On the 28th of November, I’ll have lived in the City of Angels for a year. So much time has passed and I thought now would be a fitting time to share some more of this English lass’s thoughts on her Emerican relocation.
When my husband and I arrived in LA, we planned that I’d be driving by Christmas, we’d probably move to Abbott Kinney and I’d have a job by February. None of those of things happened. As cliché as it sounds, the best part about making plans is breaking plans.
Learning to drive on the other side of the road was hard! I had a UK driver’s license, but hadn’t driven in five years and therefore arrived in LA a rather rusty driver. You don’t realise how your body is oriented to one side of the road until you make the switch. I failed my first test on Christmas Eve – in retrospect I drove like Cruella de Vil then. I gave up for a while after failing a second time in the Spring (less Cruella-like, but not enough) and eventually passed in the Summer.
You might be wondering how I managed to live in LA for so long without being able to drive. The car is an LA icon! Thankfully we decided to live in Santa Monica (not Abbott Kinney as it’s an expensive tsunami zone) and this made it possible for me to live a very walkable lifestyle. In Santa Monica, you can walk to the supermarket (grocery store), the gym, the beach, a bunch of shops, the metro station and live in a little bubble. As I was walking past my local Starbucks I once heard someone say they never leave Santa Monica.
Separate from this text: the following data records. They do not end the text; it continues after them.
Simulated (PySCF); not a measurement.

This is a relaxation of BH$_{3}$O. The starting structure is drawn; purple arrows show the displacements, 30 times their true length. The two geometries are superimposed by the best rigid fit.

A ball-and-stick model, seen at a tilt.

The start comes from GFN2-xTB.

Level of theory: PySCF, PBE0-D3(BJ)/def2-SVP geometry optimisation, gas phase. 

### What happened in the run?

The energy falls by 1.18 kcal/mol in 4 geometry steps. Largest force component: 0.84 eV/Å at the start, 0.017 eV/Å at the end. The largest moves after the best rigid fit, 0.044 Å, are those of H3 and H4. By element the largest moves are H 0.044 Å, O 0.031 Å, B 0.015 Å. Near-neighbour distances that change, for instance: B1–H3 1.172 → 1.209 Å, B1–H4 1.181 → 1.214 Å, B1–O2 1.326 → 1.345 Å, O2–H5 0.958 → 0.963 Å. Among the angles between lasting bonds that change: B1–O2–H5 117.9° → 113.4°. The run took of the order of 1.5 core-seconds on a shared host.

Not being able to drive has also given me the opportunity to get very lost and experiment with LA’s public transport. The consensus is that if you’re in LA, you need a car. As an ex-Londoner, I’m used to delayed trains and, particularly on the Tube, a lack of personal space. I mentioned in a previous post that, before moving, I was told a fable about some visitors exploring LA on foot. As they went about their day, drivers would pull over and ask if their car had broken down and if they needed help. As someone who takes the bus every week, I can confirm that the system has its blips, but overall, the transport here’s pretty good. Unlike in the UK, my trains haven’t been delayed by “leaves on the line” yet.
Getting a job in LA was difficult because American companies generally require you to have a degree. Unlike in the UK where I could work my way up, no one wanted to give me a job unless I started at the bottom again. Eventually, after much procrastination, a dalliance in the social media world and many yoga classes to “find” myself, I decided that maybe now would be a good time to change careers. In August, I enrolled at community college. I have been out of education for nine years so it’s been an adjustment; I intend to dedicate a whole post to that in the future.
I’ve experienced many other surprises in moving here – good and bad. I’ve made unexpected friends via Instagram, become a fitness addict and fallen in love with the region’s diverse flora in a very geeky way. There have of course been frustrations. The Social Security Administration thinks my name is Jessic, the IRS is wrongly insisting I pay taxes on my UK earnings from last year and the US Citizen and Immigration Service sat on my green card for most of the year. Moving to a new country is an adjustment, but third time lucky, you will pass that driving test!